Further, my engine has never been CPU-bound

I also found that reducing the polycount of a VBO below a certain value (under 75 on my card), won't increase performance anymore. So in the end I might have to do geom-grouping anyway, whatever overhead LWJGL has. Or do that "pseudo-instancing" or yours, whatever it may be

Under 75 polygons, you *are* CPU bound. Also, no matter the scene you're rendering, the CPU always affects the frame rate to a certain degree.
Pseudo-instancing is very simple actually. Instead of changing the modelview matrix for every object in the scene, you only load the view matrix at the beginning of the frame and then pass the model matrix individually for every object. The trick is to pass the model matrix as a bunch of "persistent" vertex attributes. Because the modelview matrix is not changing, the driver doesn't have to "touch" the shader code for every object and that's where the speed-up comes from.
Go
here for details and sample code (search => pseudo).
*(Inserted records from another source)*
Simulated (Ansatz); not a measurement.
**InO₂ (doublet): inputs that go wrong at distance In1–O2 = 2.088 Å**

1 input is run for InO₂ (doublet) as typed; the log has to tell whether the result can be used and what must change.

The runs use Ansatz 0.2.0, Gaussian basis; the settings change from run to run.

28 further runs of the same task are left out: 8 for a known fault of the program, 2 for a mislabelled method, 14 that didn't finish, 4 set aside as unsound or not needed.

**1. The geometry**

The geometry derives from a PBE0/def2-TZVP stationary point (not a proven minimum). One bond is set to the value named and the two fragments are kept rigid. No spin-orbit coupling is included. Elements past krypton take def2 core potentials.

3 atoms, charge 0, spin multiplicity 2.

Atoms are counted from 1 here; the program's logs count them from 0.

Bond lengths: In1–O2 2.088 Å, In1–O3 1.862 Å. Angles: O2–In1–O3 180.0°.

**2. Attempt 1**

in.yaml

I've also found that this can be applied to other uniform values too. So, for example, instead of defining a model-space light position as a uniform, it's faster to pass it as a vertex attribute. Btw, because of the above model matrix trick, you end up with a vertex position in *world-space* inside the shader. This is actually very convenient and saves some instructions when you've got to do shadow mapping or calculate an eye vector (for specular, parallax, etc).